The American Institute of Architects (AIA) has announced the winners of its annual awards honoring individual architects and firms.

The AIA has bestowed the 2010 AIA Architecture Firm Award—its highest honor for architecture firms—on Pugh + Scarpa Architects of Santa Monica, Calif., recognizing the firm's 35 years of excellence. Pugh + Scarpa's work, which seamlessly blends architecture, art, and craft, has garnered 13 national AIA awards in the past 10 years, in addition to more than 40 state and local AIA awards and a 2008 Lifetime Achievement Award from Interior Design magazine. The firm also is noted for its long-standing involvement in its community, its attention to sustainable design, and its practice of nurturing in-house talent. (Read more about Pugh + Scarpa from ra's June 2007, August 2006, and January 2006 issues.)

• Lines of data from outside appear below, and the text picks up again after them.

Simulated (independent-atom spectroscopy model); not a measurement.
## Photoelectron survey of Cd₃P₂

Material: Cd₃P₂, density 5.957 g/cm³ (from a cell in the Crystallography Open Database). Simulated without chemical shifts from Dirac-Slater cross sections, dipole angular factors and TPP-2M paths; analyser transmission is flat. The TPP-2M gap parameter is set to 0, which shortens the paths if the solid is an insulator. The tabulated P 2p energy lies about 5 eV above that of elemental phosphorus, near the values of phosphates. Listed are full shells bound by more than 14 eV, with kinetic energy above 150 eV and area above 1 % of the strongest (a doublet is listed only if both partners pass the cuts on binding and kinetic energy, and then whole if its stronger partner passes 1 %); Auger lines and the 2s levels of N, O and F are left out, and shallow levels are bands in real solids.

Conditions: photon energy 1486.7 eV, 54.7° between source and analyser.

Peter Bohlin, FAIA, founder of Bohlin Cywinski Jackson (BCJ), is the 2010 AIA Gold Medal winner, the AIA's highest individual honor. Bohlin is being honored for the lasting influence his body of work has had on the theory and practice of architecture. Renowned for his versatile and contextual use of materials, Bohlin has designed everything from rural houses to nature centers to urban buildings over his long career. His projects have earned 14 national AIA awards, as well as numerous state and local AIA awards. A common thread through all of Bohlin's work is its deference to site context and tendency toward design humility, a quality the AIA notes has become increasingly rare among top-tier practitioners. BCJ received the AIA's 1994 Architecture Firm Award. (Bohlin was ra's 2000 Hall of Fame award winner. BCJ also won a 2009 residential architect design awards Grand award as well as a Merit award.)

The AIA also has honored Michael Graves, FAIA, with the 2010 Topaz Medallion for Excellence in Architectural Education to recognize his contributions to education. Graves has spent more than four decades as an architectural design and theory educator, teaching for 39 years at Princeton University's School of Architecture, serving as a visiting professor, giving lectures, and participating in design juries at several other schools of architecture in the United States. He currently serves as Princeton's Robert Schirmer Professor of Architecture, Emeritus. At Princeton alone, Graves has influenced and shaped the minds and future careers of thousands of students across several disciplines, enriching them with his own sense of the past in the context of current aesthetic and social interests, while his own exceptional career as a practitioner provided them with a positive role model, according to the AIA. For Graves, teaching has been a way to contribute to architecture's future. Graves received the 2001 AIA Gold Medal and has won 12 national AIA Honor awards; and the AIA New Jersey established the Michael Graves Lifetime Achievement Award in his honor. Michael Graves & Associates has won more than 65 AIA New Jersey awards.

Benjamin Vargas, FAIA, of Bartizan Group Architects & Project Managers, San Juan, Puerto Rico, is the 2010 recipient of the Whitney M. Young Jr. Award. Throughout his years of involvement in the AIA, Vargas has advocated to survey and remedy the lack of minority participation in the organization and in the profession. He has led many of the AIA's diversity initiatives, helping to create the Diversity Recognition program in 2009, helping to craft the organization's position statement on diversity in 2005, and participating in the planning for the Diversity Plenary in 2007. Vargas, who served as the AIA Board's Florida/Caribbean regional director in 2002, has continually worked to raise awareness of the gap between Hispanic and Latino presence in the AIA and in the profession; he has also actively encouraged collaboration and helped establish networks among practitioners in the Caribbean.

In addition to these annual awards, the AIA inaugurated as its 86th president George H. Miller, FAIA, partner at Pei Cobb Freed & Partners. Miller served as AIA first vice president throughout 2009. He joined Pei Cobb Freed & Partners in 1975 (then called I.M. Pei & Partners) and has worked on many notable projects during his time with the firm. He served as president of the AIA New York Chapter in 2003, was the New York regional director from 2003 to 2006, and chaired both the 2007 Board Community Committee and the AIA 150 Oversight Task Force.